Kristen: “What was the reasoning behind the Guild’s expansion into the greater Bay Area? What benefits do you think that change in scope has had for your membership?”

Joanne: “Forming a regional guild really boiled down to appreciating that we're stronger together than apart. All our members have a vested interest in pooling resources and leveraging economies of scale to promote the Bay Area's scene, both to people outside of our region as well as locally. To accomplish this, one thing we did that was different was work to preserve what makes each individual community of the Bay so unique and vibrant. We have a San Francisco chapter, of course, but also East Bay, North Bay, Silicon Valley and the Coast. Since a big part of our identity is celebrating diversity—the people, the landscapes, the differences in each brewery—this chapter structure means we get to celebrate these differences, and connect on a grassroots level, yet still work together to promote the region overall.

Unlike other industries, and up until recently at least, an inherent compassion for each other has been a hallmark of this industry. For the 10-plus years I’ve worked in this space, it’s always been brewers helping brewers.

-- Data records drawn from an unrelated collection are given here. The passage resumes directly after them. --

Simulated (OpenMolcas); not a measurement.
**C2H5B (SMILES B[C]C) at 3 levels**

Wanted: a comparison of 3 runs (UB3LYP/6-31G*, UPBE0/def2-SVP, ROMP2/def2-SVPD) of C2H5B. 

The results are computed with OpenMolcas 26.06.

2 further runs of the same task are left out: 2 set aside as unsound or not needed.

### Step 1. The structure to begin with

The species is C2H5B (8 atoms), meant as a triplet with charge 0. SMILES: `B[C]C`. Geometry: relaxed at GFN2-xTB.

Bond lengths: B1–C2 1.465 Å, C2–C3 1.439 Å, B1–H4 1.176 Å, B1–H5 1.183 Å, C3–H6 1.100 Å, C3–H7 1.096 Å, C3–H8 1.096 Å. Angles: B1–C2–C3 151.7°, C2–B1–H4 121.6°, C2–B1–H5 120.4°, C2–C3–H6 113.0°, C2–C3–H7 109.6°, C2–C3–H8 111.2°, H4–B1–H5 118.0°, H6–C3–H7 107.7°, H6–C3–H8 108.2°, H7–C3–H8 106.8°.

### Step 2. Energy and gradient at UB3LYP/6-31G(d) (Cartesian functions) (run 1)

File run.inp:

Transitioning into a regional guild—from 30 to over 130 members—has required a lot of hard work, including stepping back to ask ourselves what makes sense for the organization and our members, what's the best way to do this or that, and so on. It's still a work in progress, but we're seeing benefits already, and are really excited about where we're headed.”

Kristen: “The expansion of the Guild’s membership seems to mirror the expansion of craft beer in the last decade. What excites you about the beer industry right now?”

Joanne: “It’s exciting to see the creativity that first sparked the revival of craft beer still going strong, both here and abroad. Whether Hazy or Brut, or whatever your shade of sour is, there's a lot out there to both challenge preconceptions of beer and tantalize taste buds.”

Kristen: “With that rapid expansion has come difficulties as well, including breweries closing or being forced to scale back distribution. What challenges do you foresee in the future?”

Joanne: “Whenever a market matures, there's going to be fallout, particularly for businesses whose underpinnings may be shaky—whether it’s faulty assumptions, over-leveraging, poor timing, inexperience at managing a business, misunderstanding the market or what consumers want, and so on. It's sad, often tragic—and I hope we're not at a point where that's something those still standing would cheer. 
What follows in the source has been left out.